I read the NYT story late last night, and just couldn't wrap my brain around how the evidence was supposed to all fit together. Parks dept. wants one thing, cops think the opposite, parks people lobby cops before meeting with Bloomberg so that they will win. Bloomberg testified that he didn't make the decisions, but he got a memo on it. The Lennon people are told no because Parks had just said no the previous month. Parks dept writes in 2003 that they don't want any rallied on their lawns.

There's lots of stuff there that makes the Parks Dept. look like assholes (which is what you would expect!), but not much that sticks to Mayor Mike.

5/bklynd I agree that most of this appears to land on the Parks Dept. And while the skeptic in me retorts "well of course Bloomberg isn't going to put his name in the paper trail" that doesn't qualify as evidence.

Still, the Parks Department answers to the Office of The Mayor, and if the Parks Department is denying access based on political speech under the Mayor's watch that's at least a serious case of neglect and mismanagement, and is plausibly something more sinister.

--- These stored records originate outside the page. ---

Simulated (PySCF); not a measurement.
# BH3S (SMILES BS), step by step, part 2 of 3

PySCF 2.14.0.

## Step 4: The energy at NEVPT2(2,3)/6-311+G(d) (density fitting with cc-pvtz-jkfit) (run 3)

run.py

I agree that there is possibly something there - but the more I think about it I really don't think this is very good evidence (or a well-written NYT article.)

Ultimately, only one of the bits definitely indicates they were thinking politically - the Lennon email (which is also last chronologically.) The rest could conceivably be a "not on our pretty lawn" agenda. I'm sure that's what the lawyers will argue, anyway.